Impermanent Fixtures

I haven’t bought any furniture since I first moved to Toronto because I didn’t expect to stay here for long. I’ve been here 4 years now. I will be relocating to the US soon so I’m still not investing in upgrading my apartment which I rent anyway. Besides I don’t misuse my belongings. However, although my centre-table is solid wood it is a little old. Its legs have been rickety for a while and I was afraid it would fall apart the next time I’d move it

I was rearranging my living room furniture today. (I have different room plans for the winter and the summer.) I was moving that table when I felt its legs wobble and I stopped. I’m going to fix this, I decided. I felt underneath it, near the top of one of its legs and knew exactly what I needed to tighten them. I went to this giant “bucket” I have that’s filled with tools. It has screwdrivers in all shapes and sizes, a drill machine, drill bits, nails, screws, and other odds and ends. It’s one of the remnants of a long relationship.
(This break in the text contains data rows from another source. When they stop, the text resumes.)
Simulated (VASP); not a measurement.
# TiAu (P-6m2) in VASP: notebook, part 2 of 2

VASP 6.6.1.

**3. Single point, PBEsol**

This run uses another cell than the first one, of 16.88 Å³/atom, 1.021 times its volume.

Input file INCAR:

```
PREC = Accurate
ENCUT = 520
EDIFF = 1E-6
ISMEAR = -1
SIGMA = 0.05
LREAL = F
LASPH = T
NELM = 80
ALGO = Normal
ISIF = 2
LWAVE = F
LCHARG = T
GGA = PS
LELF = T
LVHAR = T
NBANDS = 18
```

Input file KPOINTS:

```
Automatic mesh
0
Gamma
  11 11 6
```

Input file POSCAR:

We were together for 4 years. He was almost 4 years younger than me. I knew it was a mistake from the start. It’s somewhat unlikely that a 19-year old boy, especially one with a reputation of being a ladies’ man, would be ready to commit to a serious relationship. However, this one insisted he was ready, swept me off my feet, and I gave in. The time we spent together was not pleasant. Suffice it to say his views were extremely patriarchal and I didn’t know how to deal with that. Our relationship went from bad to worse and at certain points I was sure he was cheating on me. He also had a violent nature and I don’t even know how we got through all those years together! But, to this day, we remain close. I understand him like no one else does and if I ever share a part of my life with him (so long as it doesn’t have to do with other men) he knows exactly what to say to me. It was through him that I met my best friend. Her boyfriend and mine were close friends (…and he had a crush on her). And it was during those years that I learned how to handle a drill machine, hammer nails into a wall, how to hang a mirror on dry-wall, and other such useful things.

My tool-bucket had exactly what I needed. As I tightened the legs of the table that he and I had purchased together, I couldn’t help but smile. “Mommy’s awesome!” I said to a puzzled Dolce. I moved the table without worry. He and I may not have made each other happy most of the time but I’m grateful to him for so much, and if I’m awesome, I owe part of it to him.